Today Bashar rules perhaps two-thirds of the country, and millions have become refugees. If he ever loses his Russian and Iranian allies because they have problems at home, it is hard to see his regime surviving. The currency has collapsed. Over 2,500 Syrian Pounds are needed to buy one US dollar. In 2010, it was less than fifty. Inflation is at well over 100 per cent per annum, and there are chronic shortages. In Damascus, power outages this Ramadan officially last six hours out of seven (unofficially it may be far worse). At the same time, Syria has become a narco-state, its most significant export being the amphetamine Captagon. There are experts who say this is deliberate policy to force other Arab countries to resume normal trading relations with Syria, so that the regime can be weaned off producing and selling it.

If Israel’s campaign spreads beyond Gaza, much of it will be fought on and over Syrian soil.

Much of the east of the country is controlled by the self-styled Syrian Democratic Forces, dominated by Syrian Kurds. In response, Turkey has occupied a buffer zone along much of the northern border. This is aimed at keeping as many refugees as possible in Syria and, above all, at preventing the emergence of a Kurdish state. To the north west of the country, the hills and mountains of Idlib province are home to two million refugees who prefer life there to living under Bashar. They remain under chaotic opposition control dominated by the authoritarian Salafis of Hay’at tahrir al-shaam (HTS). Once loyal to the regime or at least quiescent, Druze-dominated areas around Suwayda, along the Jordanian border, have seen protests by women calling for the overthrow and prosecution of Bashar. This February, for the first time, a demonstrator there was shot dead by security forces. At the same time, like a jack-in-the box that cannot be suppressed, the self-styled Caliphate of Isis remains active, still able to expand into an area if a vacuum emerges.

These embers could easily burst into pyrotechnics again. Last time around, half a million people died. Israel’s forensic destruction of the Iranian Consulate in Damascus on 1 April killed two top Iranian commanders. If Israel’s campaign against the ‘axis of resistance’ spreads beyond Gaza, much of it will be fought on and over Syrian soil. If Israel neuters Hezbollah after a conflagration of unimaginable intensity, the main beneficiary might well be Isis or a new incarnation of it. Is that what the West wants?

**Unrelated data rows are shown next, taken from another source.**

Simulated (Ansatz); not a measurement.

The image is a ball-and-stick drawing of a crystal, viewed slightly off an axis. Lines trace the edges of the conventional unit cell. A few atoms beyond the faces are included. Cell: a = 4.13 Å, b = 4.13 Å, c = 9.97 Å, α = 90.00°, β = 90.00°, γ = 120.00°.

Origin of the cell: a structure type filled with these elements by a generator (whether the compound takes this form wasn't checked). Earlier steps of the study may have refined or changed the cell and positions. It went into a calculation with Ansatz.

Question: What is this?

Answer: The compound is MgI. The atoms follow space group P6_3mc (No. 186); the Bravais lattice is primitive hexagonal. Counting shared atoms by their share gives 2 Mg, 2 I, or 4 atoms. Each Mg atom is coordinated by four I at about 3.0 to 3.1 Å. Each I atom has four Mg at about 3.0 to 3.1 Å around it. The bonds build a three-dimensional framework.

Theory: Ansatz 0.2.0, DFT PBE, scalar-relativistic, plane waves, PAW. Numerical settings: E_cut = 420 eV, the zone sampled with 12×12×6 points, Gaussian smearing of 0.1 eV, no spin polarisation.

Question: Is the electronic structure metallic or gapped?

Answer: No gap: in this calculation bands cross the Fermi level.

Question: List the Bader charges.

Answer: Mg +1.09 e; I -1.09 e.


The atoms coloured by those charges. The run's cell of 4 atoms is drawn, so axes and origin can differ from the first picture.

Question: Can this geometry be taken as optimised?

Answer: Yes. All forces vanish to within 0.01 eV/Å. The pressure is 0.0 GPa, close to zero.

The least worst option for Syria may lie in encouraging and deepening the thaw between Saudi Arabia and Iran. Saudi Arabia has finally ended the export of the Wahhabism that morphed into the ideology that underpinned Al Qaeda and Isis. It shares an interest with Iran in a quiet and quiescent Syria. A complete rapprochement between the two would be good news for Bashar. Whether that would make it good news for the Syrian people is another question, but at least it might save them from another proxy war, one in which once again there would only be estimates of the numbers killed.